So what’s a war movie anyway? Is it any film in which shots are fired on a battle field? The question seems pertinent enough to warrant a new paperback edition of the 2011 book from University Press of Kentucky, The Philosophy of War Films.
The essay collection’s editor, David LaRocca, cites The Lives of Others as a war movie; yes, it takes place during the Cold War (is any film set between 1946-1989 a war film?) and deals with human conflict (so does Whiplash). Where’s the war, some might ask? LaRocca also includes The King’s Speech, which ends as World War II begins, but is really about one man’s triumph over personal affliction; and Argo, about geo-political turmoil that fortunately fell short of war. If one of philosophy’s tasks is drawing careful definitions, some of these choices seem decidedly unphilosophical.
Despite the almost meaningless scope LaRocca proposes for his subject, he makes many insightful observations, especially over the relation between the truth of war and the images of war on screen. It’s all fiction to some degree, but with what level of veracity? War films—movies of all kinds—are “as real, as verifiable, as true as a dream or a nightmare,” La Rocca writes. “Film is a forum for negotiation, not a fixed document; it is art, not history.”

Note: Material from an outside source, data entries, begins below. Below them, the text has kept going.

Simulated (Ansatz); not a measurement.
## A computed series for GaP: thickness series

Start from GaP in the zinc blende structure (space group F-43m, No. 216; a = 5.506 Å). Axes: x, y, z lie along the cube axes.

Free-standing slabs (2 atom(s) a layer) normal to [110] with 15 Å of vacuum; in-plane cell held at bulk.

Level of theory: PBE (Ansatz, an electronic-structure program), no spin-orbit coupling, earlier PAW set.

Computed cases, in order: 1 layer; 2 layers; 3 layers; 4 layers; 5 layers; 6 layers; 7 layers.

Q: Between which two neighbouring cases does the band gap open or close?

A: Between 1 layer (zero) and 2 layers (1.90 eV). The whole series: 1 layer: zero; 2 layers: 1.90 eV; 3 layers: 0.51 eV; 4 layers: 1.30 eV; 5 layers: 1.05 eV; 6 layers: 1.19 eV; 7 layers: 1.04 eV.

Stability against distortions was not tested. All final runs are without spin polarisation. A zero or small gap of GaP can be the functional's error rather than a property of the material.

There were many stimulating points made by the other essayists that contributed to The Philosophy of War Films. Some good thoughts are embedded in dense, hard-to-penetrate prose; other essays are lucidly written—their authors determined to communicate their ideas beyond the sterile precincts of academic conferences. In “War Pictures,” Garrett Stewart investigates the conversion of war movies from heroic epics into glorified surveillance videos (with reminders that media technology has often been driven by military R&D). The book was published before American Sniper, but his point remains apt; it’s a slow read but worth the effort. Inger S.B. Brodey’s “The Power of Memory” is actually enjoyable as prose as well as its fascinating comparison of post-World War II films by John Ford and Akira Kurosawa with cowboys and ronin as nostalgic symbols of a pre-industrial commercialized.